Acrylamide is now widely known as a potential carcinogen produced when certain foods are cooked. It's also a commodity chemical used to make high-molecular-weight water-soluble polymers. The major uses for polyacrylamides are as additives for water treatment and papermaking and for petroleum production.
Like acrylamide, NVF is readily polymerizable to a high polymer, Beckman said. Another feature of NVF is that the amine group in the polymer backbone is amenable to functionalization. NVF copolymerizes well, and it can be used as a building block to make larger monomers and other compounds.

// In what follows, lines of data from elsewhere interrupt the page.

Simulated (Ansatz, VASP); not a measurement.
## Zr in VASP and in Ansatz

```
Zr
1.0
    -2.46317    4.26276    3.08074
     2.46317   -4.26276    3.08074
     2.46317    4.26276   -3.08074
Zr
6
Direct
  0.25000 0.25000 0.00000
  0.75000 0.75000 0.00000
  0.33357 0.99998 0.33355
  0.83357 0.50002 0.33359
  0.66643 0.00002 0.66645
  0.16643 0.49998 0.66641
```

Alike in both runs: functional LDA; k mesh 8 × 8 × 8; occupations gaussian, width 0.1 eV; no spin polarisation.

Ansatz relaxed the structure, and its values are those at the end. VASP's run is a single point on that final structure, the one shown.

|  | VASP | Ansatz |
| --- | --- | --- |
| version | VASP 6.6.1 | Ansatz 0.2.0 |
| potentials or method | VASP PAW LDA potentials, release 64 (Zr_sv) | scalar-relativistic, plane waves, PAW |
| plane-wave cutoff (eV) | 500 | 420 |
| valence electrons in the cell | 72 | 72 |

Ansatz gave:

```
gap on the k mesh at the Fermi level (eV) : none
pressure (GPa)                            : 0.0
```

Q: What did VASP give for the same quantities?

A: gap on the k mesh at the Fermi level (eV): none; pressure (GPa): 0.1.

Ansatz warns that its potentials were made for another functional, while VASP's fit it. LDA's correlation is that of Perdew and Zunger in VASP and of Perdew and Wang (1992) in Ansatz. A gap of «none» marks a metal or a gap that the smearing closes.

Air Products & Chemicals began exploring NVF chemistry and its potential uses in the 1980s, Beckman said. But after some time, the company concluded that demand wouldn't be sufficient for NVF to become a commodity chemical. In 2000, Air Products donated some 80 patents covering NVF to the University of Pittsburgh. This type of intellectual property donation is common for companies that don't plan to develop a technology or don't need to keep it shelved to prevent a competitor from developing it. The win-win deal gave the university valuable assets, and Air Products qualified for a tax credit.
The university, in turn, obtained funding from the state of Pennsylvania to further develop the technology and look for applications. Northaven was incorporated in January and has licensed the Pitt technology to carry it forward.
The Air Products synthesis involves reacting acetaldehyde with formamide to make hydroxyethylformamide, which is reacted with additional formamide to form ethylidene bisformamide. The bisformamide is thermally dissociated to NVF and formamide, which can be recycled.
BASF also produces NVF using a multistep reaction involving acetaldehyde, hydrogen cyanide, and formamide to make cyanoethylformamide, which is thermally dissociated to form NVF and recyclable HCN. "BASF's process is atom-economical chemistry, a cyclic process with efficient use of raw materials and energy," Beckman said. "But the problem is that the 'fail-safe' handling of HCN adds cost to the process."
THE PRICE for NVF was about $2.25 per lb in 2004, he noted, while acrylamide sells for about $1.00 per lb. "Can we use the concepts of green chemistry to make the monomer more cheaply to compete with acrylamide?" he posed. Beckman and his Pitt colleagues believe they can, and their goal is to "telescope the synthesis into a one-pot reaction that can be carried out at a lower temperature," he said.
Meanwhile, Northaven will focus on applications development. One avenue Northaven is exploring is reaction of NVF copolymers with a reducing sugar such as glucose to make gels. It's a variation on Maillard chemistry, Beckman noted. An application for the gels is to enhance the "wet strength" of a slurry of cellulose in water during papermaking. Typically, halogenated compounds are used, Beckman said, but paper producers have been moving toward chlorine-free processing during the past few years to improve their environmental performance. Pilot-scale test runs using NVF-based gels give similar results to the halogenated compounds, he said.
Another potential application is to assist in petroleum recovery from oil wells. Several products currently are used to help pump oil out of the ground, including chromium(III)-based polyacrylamide gels, Beckman noted. This type of gel typically does not hold together well in saltwater, he pointed out, but the NVF gels continue to work well even in high-salt conditions.
Beckman said that 10 years ago an academic like himself likely would have developed a sponsorship agreement with a large company to further develop the NVF chemistry. Large companies today seem to have moved away from this approach, and academics are working directly with the investment community through the creation of small companies. "I find the whole process fascinating to observe," he concluded.